Those changes actually may be on the horizon, however. Deputy Attorney General James Cole said during the hearings that his office had started conversations with the Treasury Department about a possible fix to the banking woes.

Not everyone who testified was pro-pot, however. Project SAM spokesmonkey spokesman Kevin Sabet warned that relaxing federal marijuana policy would create a public health epidemic.
“When we can prevent negative consequences of the commercial sale and production of marijuana now, why would we open the floodgates, hope for the best, and try with limited resources to patch everything up when things go wrong?” Sabet asked the panel.
Yeah, because drug dealers give a shit about asking your kids for an ID and all.
The other main dissenting voice came from Sen. Charles Grassley, a Republican from Iowa. He argued that marijuana legalization would be a public safety nightmare. He said that marijuana prohibition is “based on what science tells about this dangerous and addictive drug.”
Apparently Grassley has never actually read any research on cannabis whatsoever.
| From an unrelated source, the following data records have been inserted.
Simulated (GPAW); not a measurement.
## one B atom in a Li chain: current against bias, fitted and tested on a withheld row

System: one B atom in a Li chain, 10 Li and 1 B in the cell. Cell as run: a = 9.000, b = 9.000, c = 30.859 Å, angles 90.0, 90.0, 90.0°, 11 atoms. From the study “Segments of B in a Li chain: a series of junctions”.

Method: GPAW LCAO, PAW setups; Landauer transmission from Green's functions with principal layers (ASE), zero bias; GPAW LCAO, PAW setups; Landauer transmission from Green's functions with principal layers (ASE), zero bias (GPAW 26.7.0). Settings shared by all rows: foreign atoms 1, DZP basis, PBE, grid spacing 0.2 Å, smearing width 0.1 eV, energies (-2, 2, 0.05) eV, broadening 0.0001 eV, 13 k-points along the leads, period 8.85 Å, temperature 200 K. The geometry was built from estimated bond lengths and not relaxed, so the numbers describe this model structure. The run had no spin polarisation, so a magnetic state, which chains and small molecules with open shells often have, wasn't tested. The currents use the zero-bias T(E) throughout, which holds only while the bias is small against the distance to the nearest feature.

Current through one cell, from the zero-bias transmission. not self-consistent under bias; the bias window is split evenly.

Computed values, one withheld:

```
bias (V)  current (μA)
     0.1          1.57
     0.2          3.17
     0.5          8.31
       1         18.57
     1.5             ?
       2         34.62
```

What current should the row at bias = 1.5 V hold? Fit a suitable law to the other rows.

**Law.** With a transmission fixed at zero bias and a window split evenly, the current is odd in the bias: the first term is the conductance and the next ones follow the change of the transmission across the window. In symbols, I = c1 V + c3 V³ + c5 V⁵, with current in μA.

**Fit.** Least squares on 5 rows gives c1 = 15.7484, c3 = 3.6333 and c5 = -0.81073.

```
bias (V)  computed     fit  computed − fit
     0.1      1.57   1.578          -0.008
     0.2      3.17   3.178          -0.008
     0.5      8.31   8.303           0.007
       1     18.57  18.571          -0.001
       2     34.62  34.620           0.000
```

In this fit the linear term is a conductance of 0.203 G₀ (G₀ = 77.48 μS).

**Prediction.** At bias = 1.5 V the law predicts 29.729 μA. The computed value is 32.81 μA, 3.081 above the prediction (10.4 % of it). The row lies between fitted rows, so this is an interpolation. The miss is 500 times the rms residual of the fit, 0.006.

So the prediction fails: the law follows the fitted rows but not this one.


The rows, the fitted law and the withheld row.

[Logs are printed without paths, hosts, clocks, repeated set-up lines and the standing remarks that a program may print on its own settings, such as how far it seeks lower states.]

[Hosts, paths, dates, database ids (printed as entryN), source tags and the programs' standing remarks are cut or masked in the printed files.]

Still the conversation at the federal level is seen as a major step forward in a rapidly changing national perspective on cannabis. Marijuana Policy Project spokesman Dan Riffle praised the senate for starting the conversation. But he says the conversation can’t just stop here, real changes need to be made.
“The administration is doing its best to work around federal law, but a better approach would be to simply fix federal law and permanently resolve this conflict,” he said.